[If you are looking for a quick answer, jump here.]
Yesterday morning was probably one of my least favorite in recent memory. I arranged to take the day off to go shopping with my wife, but I had to check-in to make sure everything was okay at the office. I checked my email from home and found that there were suddenly two issues reported on my project that was scheduled for an update in production that night.
Needless to say I had to address the problems. It turns out that neither were more than a five minute fix in each case. However, I got slammed with an unrelated issue on my laptop that brought me down to a crawl. At one moment I was reproducing the error the users reported, the next I made the code change and tried to run the web application again and got a totally unrelated error: "asp.net ajax client-side framework failed to load".
I searched the web and found lots of hits, but wasn't having any luck. Most of them involved deployment to another server. In my case, AJAX just suddenly stopped working on my box. I was in dire straits. I needed to get the fix to the customers as soon as possible, and I had no way to confirm it.
I described the problem to my wife, and I discovered yet another reason I can be certain I married the right woman. She simply said to me, "Why don't you try it on your other computer?" Duh!

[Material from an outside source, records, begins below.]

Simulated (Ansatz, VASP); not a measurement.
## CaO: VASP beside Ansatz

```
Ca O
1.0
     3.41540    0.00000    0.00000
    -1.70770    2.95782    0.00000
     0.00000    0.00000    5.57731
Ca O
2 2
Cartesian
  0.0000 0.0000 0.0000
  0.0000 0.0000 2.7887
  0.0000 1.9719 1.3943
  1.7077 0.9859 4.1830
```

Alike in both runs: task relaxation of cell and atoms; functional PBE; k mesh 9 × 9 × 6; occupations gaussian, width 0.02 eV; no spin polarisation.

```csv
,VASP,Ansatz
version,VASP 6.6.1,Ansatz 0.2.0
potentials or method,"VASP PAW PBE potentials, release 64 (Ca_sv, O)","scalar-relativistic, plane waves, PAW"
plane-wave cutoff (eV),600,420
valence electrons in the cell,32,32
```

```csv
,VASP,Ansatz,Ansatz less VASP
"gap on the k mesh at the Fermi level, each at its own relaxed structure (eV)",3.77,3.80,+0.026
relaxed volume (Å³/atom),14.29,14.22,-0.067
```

I had upgraded a few months back from one laptop to another. So, I still had the old laptop laying around. I just needed to get the project updated from svn. After that I was able to make the fix, test and deploy.
Resolution However, I still needed to figure out what was going on with my new machine. I left it alone yesterday and picked it back up again this morning. I gave up on my Google search temporarily and found .Net 3.5 SP1 in my Control Panel - Add/Remove Programs. I clicked Change... and was relieved to see a "Repair" option.
With bated breath I waited for Windows to complete the repair. After a few minutes of reading blogs in Google Reader, I saw that the repair was complete. Now for the test. I ran my web application and all of the Ajax errors disappeared.
Perhaps this was coincidental; who knows. I suppose I could go through my logs, but I'm back in business and that is good enough for me. Of course, this doesn't explain how Ajax got broken in the first place.